Checking In On the VCs

Back in August, I authored a brief post on VC spending. I was curious to see how and where VCs spent their money. As VC firms get the first look at new projects, keeping tabs on where VCs are putting money can tell us what the future of the crypto market looks like. As market conditions have only recently started to improve, and excitement still seems far off, VC funding is still compressed and much lower than in preceding years. At the same time last year, crypto markets had raised around $20B – four times the amount in 2023. If market conditions continue to improve, I expect this number to rise dramatically as fair-weather VCs return. But for now, VC funding has slowed to a crawl.

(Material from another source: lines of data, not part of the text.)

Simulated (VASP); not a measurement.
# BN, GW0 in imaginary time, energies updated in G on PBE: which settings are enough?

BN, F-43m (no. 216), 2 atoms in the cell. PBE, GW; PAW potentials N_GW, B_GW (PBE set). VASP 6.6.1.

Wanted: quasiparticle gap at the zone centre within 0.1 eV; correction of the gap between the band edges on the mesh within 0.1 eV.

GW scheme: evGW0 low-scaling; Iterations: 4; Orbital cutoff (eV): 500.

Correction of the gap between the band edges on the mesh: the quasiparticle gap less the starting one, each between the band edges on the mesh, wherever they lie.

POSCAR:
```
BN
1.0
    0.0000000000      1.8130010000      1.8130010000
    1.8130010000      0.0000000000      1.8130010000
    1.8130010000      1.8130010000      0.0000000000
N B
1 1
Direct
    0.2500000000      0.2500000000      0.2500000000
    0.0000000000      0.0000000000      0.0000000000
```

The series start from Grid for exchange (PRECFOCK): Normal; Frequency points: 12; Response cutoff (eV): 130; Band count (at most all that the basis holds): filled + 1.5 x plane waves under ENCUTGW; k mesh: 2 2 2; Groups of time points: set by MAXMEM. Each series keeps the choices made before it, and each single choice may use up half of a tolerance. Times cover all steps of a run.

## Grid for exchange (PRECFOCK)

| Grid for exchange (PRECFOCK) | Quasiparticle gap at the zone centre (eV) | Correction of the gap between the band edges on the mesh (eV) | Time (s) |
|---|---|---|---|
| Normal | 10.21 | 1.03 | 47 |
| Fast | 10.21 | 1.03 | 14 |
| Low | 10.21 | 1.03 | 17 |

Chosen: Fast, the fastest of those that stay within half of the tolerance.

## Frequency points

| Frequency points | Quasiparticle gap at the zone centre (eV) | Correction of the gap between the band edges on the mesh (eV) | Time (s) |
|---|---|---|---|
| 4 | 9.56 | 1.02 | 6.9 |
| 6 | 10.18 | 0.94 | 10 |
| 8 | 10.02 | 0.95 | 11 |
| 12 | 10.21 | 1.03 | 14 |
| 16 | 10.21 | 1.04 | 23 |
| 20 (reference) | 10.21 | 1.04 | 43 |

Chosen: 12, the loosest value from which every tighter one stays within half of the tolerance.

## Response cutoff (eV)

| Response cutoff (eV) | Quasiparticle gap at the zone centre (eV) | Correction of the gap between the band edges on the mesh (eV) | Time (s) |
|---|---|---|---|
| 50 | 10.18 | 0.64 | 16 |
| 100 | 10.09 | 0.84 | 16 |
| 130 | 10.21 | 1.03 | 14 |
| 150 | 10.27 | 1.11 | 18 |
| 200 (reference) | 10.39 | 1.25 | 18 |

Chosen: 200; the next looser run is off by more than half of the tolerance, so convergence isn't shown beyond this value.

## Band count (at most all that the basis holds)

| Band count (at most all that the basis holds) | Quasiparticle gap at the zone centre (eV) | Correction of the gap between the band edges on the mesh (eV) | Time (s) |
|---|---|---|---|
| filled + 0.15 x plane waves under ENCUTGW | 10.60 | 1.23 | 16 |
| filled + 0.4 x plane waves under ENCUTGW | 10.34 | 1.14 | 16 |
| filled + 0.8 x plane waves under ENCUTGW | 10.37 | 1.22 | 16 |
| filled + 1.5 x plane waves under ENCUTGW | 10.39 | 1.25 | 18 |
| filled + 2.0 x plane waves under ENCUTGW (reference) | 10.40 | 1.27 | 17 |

As of August, infra projects raised almost $975M from VCs. And now, as of October, infra projects have raised $1.07B. The next largest sector, Gaming, brought in a little over half of infra projects at $524M, and DeFi projects took up third place at $394M raised. I attribute the popularity of infra projects to bandwagon VCs who threw money at staking-related projects when ETH transitioned to PoS and liquid staking derivatives were all the rage. The app layer for crypto didn’t seem to hold much interest for VCs at the time (and not currently either, apparently).

But, a more interesting picture emerges when we dive deeper into the data. When we compare the sheer amount of projects, we see that DeFi projects have been the most common. YTD, there have been 98 DeFi projects, 92 infra projects, and 55 projects classified as Gaming. So even though there are roughly equal amounts of DeFi and infra projects, infra projects have commanded a high premium, been oversubscribed by eager VCs, or VCs are discounting and uninterested in DeFi.

VCs skewing towards infra projects can also be seen in the average amount raised. DeFi projects, on average, raised around $4M, while infra, on average, raised $11.5M for each project. Gaming projects meanwhile raised an average of $9.37M per project. The only project category to raise less than DeFi projects was data projects – of which there was only one.

The Take Away

I find this data extremely interesting as we get some insight into VCs and the future of the market. VCs see projects first, so what they fund can determine liquid markets later. The data seems to suggest a market with lots of infra projects at a high valuation, lots of DeFi with a relatively low valuation, with Gaming landing somewhere in the middle. As such, I would be highly cautious of infra projects in the next 6-12 months. High raise amounts suggest higher valuations. High valuations suggest inflated token prices if and when they come to market. High token prices mean little ‘meat’ on the bone for buyers later on.

Meanwhile, and I can’t believe I am writing this as I have become skeptical of DeFi, but based on VC raises, DeFi may present a better R/R. There are a commensurate amount of DeFi projects to infra, but they have not been able to raise the same amount and, on average, raise less money. Lower raises suggest lower valuations and lower valuations suggest more upside if and when they come to market with a token. New DeFi projects may be the place if people are looking for deals.

Getting accurate data on VC funding is challenging. As such, take these numbers with a grain of salt. VC funding is pretty secretive; this is not an exhaustive list of what is happening. Secondary sales of locked tokens, backroom agreements, and more can affect the PA when these tokens come to market. Sometimes, public raises don’t reflect the most recent sale to VCs. Regardless, this data is a fascinating glimpse into the mindset of VCs and the market we will see in the next few months – one of lots of infra and potentially poorly funded DeFi projects.